A hand puts a paper in a ballot box

This is the first post in a series on how to organize and be heard in public discourse. It’s largely US-centric, but many principles will apply to any liberal democratic civil society setting.

You’ve made a commitment to leveling up your political organizing practice, and I’m thrilled to get to encourage you along the way.

You may be wondering if you can really do much of anything that will make a difference. I think you can. Here’s why…

I’m on the autism spectrum and was raised as a Jehovah’s Witness. That means I was taught to speak up even when I probably ought not to, which I was perhaps a bit too inclined to do in the first place because of being on the spectrum. It’s also possible that because my mom wouldn’t let us casually invite friends over, or ask for invitations to other kids’ houses, or have any friends outside church, almost any kid would have been poorly socialized after that.

Also, I was raised to believe that voting is something like a sin.

For real.

So, it might not be obvious that I should have ever gotten into political work, or that I’d have been so inspired by it that I’d have stuck with it since near about the turn of the century.
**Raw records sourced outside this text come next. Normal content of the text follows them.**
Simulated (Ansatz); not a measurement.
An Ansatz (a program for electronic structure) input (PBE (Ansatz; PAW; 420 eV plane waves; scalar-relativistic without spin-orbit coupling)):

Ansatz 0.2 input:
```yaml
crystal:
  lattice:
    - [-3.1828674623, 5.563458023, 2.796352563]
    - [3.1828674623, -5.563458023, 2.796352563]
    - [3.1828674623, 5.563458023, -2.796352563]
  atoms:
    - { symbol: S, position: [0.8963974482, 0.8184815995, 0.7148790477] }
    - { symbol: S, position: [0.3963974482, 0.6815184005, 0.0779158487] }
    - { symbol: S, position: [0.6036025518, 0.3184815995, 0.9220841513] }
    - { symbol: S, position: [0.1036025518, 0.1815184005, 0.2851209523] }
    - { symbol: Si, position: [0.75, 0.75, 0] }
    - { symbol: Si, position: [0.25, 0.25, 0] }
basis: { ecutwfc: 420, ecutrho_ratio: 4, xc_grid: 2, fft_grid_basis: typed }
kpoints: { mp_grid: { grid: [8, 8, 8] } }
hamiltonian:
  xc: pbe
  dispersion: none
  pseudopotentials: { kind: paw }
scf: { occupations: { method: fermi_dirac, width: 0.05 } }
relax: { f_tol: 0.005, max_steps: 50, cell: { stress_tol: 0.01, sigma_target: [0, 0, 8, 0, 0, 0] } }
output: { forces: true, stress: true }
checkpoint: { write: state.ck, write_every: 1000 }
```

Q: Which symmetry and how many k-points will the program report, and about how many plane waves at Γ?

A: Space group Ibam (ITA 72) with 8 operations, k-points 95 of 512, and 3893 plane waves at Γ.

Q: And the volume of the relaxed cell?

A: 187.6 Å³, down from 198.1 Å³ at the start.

(I’m tickled by getting to refer to things that happened during my lifetime as ‘turn of the century.’ Especially as I was one of those people who decided to ring in the 2000 New Year at a campsite near a National Park—Mt. Rainier, if you must know—because I had watched a little too much of that show, Millennium, and read way, way too much about the Y2K bug panic.)

From what I used to think about politics, and what you might have thought once, too, people like me shouldn’t be in it.

Not from a political family.

Not from money.

Not a lawyer. (Not that there’s anything wrong with that if you are!)

Personally, often awkward. 

Instead of an Ivy League degree started right out of high school, I pursued an associate degree at community college over three years of part-time study in my late 20s, and transferred my credits to finish a Bachelor of Arts at The [infamous] Evergreen State College.

(Evergreen wasn’t infamous at the time as anything but being the rain-soaked liberal arts college Matt Groening went to.)

I was divorced, a Silicon Valley tech startup washout, halfheartedly working in internet marketing and running a political blog that had started as a space news enthusiast website, when I got involved enough in politics that I started showing up to local political party functions and volunteering.

Why me?

Well, why anyone?

Why you?

Here’s why me, and you. Or anyone.

All kinds of people are in politics. And they should be. Because democracies are supposed to be run on the informed consent of the governed (that’s us.) This form of government doesn’t work well if a lot of people from different backgrounds don’t show up and participate in the policy conversations that run our lives.

People who work in government and elected office can only know so much about things they haven’t experienced or heard about, but that you might have.

In their careers, people in government learn more about what they happen to read about, or what people come to them and tell them. But they hear a lot more from restaurant owner association lobbyists than they do from restaurant workers, or even from the owners of small, family restaurants.

You can understand the effects this might have on the kinds of policies that seem like a good idea to them, right?

It’s not that politicians shouldn’t hear from any particular kind of person—restaurant association lobbyists are people, too—it’s that they don’t hear enough from enough different kinds of people, because most citizens don’t act like politics is any of their business more often than maybe Election Day … even though it affects each of us, every day.

So, this series isn’t about teaching you what to say when you’re engaging in political work.

(Although we will cover some things not to say!)

This series is about having you build—or strengthen—the habits of someone who shows up for democracy as a citizen, rather than a bystander.

In a deep way, it’s about protecting the commitment to talking our problems out with each other instead of coming to blows.

Even if talking our problems out doesn’t always go so well, so long as everyone keeps their hands to themselves, everyone going home grumbly is better than how a lot of human history went. Part of getting that result is making sure people are heard so that problems aren’t ignored until they boil over.